My org.chameleion.Boot.plist didn't have a "<key>Kernel Flags</key>" line to edit. Do I just add the line in?
 
Current thinking is that adding the kernel-flags is unnecessary and actually causes issue with iMessage and other Apple applications. I left it out when I built last week, and everything worked without a hitch.
 
Striping Fusion Drives Together for a Hackintosh

I experimented with several ways to use my two SSDs and two HDDs together (happily, they were bought with someone else's money).

I tried using the Gigabyte Jmicron raid support for SSD HDD caching and was underwhelmed.
I tried striping the HDDs in the Jmicron and building a fusion drive with one of the SSDs. It worked but I had a leftover SSD.
Finally I used the SSDs and HDDs as simple disks and built two fusion drives, pairing one SSD with an HDD and the second SSD with the second HDD.
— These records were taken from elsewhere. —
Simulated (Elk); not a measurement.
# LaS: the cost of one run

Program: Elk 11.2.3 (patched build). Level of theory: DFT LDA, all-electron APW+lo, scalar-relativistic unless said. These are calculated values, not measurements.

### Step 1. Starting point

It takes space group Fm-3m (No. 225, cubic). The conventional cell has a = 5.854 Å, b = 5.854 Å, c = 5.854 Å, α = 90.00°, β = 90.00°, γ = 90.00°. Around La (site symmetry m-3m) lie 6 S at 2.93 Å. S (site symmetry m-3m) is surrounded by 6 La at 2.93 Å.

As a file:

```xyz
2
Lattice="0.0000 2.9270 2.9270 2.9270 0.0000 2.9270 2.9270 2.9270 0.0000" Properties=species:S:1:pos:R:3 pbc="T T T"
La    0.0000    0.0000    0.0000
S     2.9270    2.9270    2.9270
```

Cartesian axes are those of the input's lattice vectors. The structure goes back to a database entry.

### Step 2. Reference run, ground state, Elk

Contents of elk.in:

I then used the appleraid functionality of diskutil to stripe the two fusion drives together. I used a command like this (for this example, the two fusion drives ended up as disk8 and disk9).

diskutil appleraid create stripe BigFuz JHFS+ disk8 disk9

This will create a new disk (disk10 for example) with a volume called BigFuz on it.

This is a good time to refresh the boot blocks and the boot file and Extras folder on each of the 4 drives involved in the fusion sets. It is not necessary to do the same for the striped disk because it is invisible to the BIOS booter.

From this point you can install a fresh system on BigFuz or restore a Time Machine backup to it, as I did.

The advantage of doing this is to improve both read and write performance over other solutions.

A simple fusion drive reserves 4GB from the SSD for quick writing and will later move that data to the HDD. After you have written 4GB, it begins writing directly to the HDD component of the fusion drive at a much slower rate than the SSD.

When you stripe two fusion drives together, each reserves 4GB for writes, allowing you to write as much as 8GB before you begin writing (much more slowly) to the magnetic media of the HDD. As a bonus, it may write as much as twice as fast while it is doing it. In my case, those writes tend to be > 550MB/sec to the SSD and almost 300MB/sec when we finally begin writing to the HDD (after 8GB).

After the write is complete, the fusion drive will wait a moment, then begin copying the data out of the reserved write area to the HDD. The speed at which this occurs is limited so that this background task does not interfere with foreground activity. When the devices are striped, both drives do the write copy simultaneously and double the rate at which the reserved write area is freed, making it available for more SSD-speed writing, sooner.

Reads benefit in much the same way. Whether the data currently resides on SSH or HDD the access is striped across both devices and may be read at a rate approaching twice what it was for a single drive.

I have verified that it is behaving appropriately with iostat disk0 disk1 disk2 disk3 1 and I see fast writes, delayed copy back to the HDD, migration of popular blocks to the SSD and demotion of those that have not been much used.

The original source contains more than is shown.